What do Adventist students around the world think mission is? That’s what Adventist Mission wanted to find out in 2017 when it launched its first-ever student film contest.
Student filmmakers from the United States to the Middle East, from the Philippines to Mexico, sent in their short films, hoping for a chance at the grand prize: an international trip to assist with filming a story for Mission Spotlight!
The “Mission is . . .” film contest launched on April 7, 2017, at the Sonscreen film festival in California. Students from all over the world were encouraged to submit 30-second films that expressed what they think mission is, and why it’s still important today. The top 10 entries were then selected by a judging panel. These 10 films were posted on the Adventist Mission website, where the public voted for their favorite films. Adventist Mission believes that films showing mission work and how God is changing lives, are important tools for evangelism and building faith. That’s why Adventist Mission produces the Mission Spotlight and Mission 360˚ short films that church members across the world watch each Sabbath.

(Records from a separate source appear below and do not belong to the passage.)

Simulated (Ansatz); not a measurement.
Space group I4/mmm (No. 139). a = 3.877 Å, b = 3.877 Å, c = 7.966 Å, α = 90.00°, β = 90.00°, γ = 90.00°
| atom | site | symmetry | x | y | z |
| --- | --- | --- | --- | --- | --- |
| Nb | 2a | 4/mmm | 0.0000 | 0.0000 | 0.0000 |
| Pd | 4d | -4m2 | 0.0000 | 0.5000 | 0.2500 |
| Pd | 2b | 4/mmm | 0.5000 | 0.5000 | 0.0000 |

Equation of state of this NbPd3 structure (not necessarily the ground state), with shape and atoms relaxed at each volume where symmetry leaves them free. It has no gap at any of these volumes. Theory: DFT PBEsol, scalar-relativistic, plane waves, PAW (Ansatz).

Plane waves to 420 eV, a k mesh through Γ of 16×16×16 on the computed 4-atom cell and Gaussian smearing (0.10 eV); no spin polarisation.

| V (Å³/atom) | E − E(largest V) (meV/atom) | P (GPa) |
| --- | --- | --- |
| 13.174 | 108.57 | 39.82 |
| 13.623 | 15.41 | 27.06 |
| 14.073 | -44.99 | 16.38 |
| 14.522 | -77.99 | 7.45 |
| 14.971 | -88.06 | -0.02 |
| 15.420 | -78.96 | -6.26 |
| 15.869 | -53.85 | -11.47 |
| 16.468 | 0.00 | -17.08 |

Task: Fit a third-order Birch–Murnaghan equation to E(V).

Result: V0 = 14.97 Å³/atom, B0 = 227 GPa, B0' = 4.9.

The Judges’ Choice Award is given to the film that was rated highest overall by the judging panel in areas such as creativity, quality, originality, and effective communication of the message. This year’s recipient, Madelyn Rogers, is a student at Southern Adventist University in Collegedale, Tennessee. Mission 360˚ interviewed her about her project.
Judges’ Choice | Madelyn Rogers
Mission 360°: Where do you attend college?
Madelyn: I attend college at Southern Adventist University studying film production.
M360°: What attracted you to filmmaking?
Madelyn: I chose to pursue filmmaking because I’ve always loved to tell stories. I think film is one of the most powerful ways we can communicate and make an impact on others, and I love the endless possibilities it holds.
M360°: What motivated you to enter the contest?
Madelyn: I decided to enter at the last minute. I didn’t really think I could do it, but finally I realized that if I didn’t try, I wouldn’t learn anything, and I wanted to learn. I knew learning by experimentation always leaves the longest impression on me, so I took the dive, pulled together a crew, found an idea, and entered it.
M360°: What does your film mean to you? How did you choose to answer the prompt “Mission is…?”
Madelyn: My film to me is a mile marker for when I began to take my education into my own hands a little more, and something I can look back on that shows I can work with others to tell a story. I collaborated with one of my crew members on the idea. We expounded a bit on an old one he’d had that he was willing for us to use, and I was excited to find a way to jump outside the lines of what most people expected from a missions video.
M360°: What message do you hope people will take from your film?
Madelyn: Through my film, I hope others will be reminded that they don’t necessarily have to wait until they have an opportunity to go overseas — they can spread light right at home, maybe even next door. Mission starts with you.
M360°: How has your film or other films you may have seen that were submitted to the contest impacted your perspective of mission?
Madelyn: I think overall these films showed me that most people do think of faraway places when they think of mission, which is understandable and also not a bad thing. My perspective wasn’t enormously affected coming out of the contest, but I was glad that we were able to approach the idea from the angle of those who perhaps aren’t called to go overseas.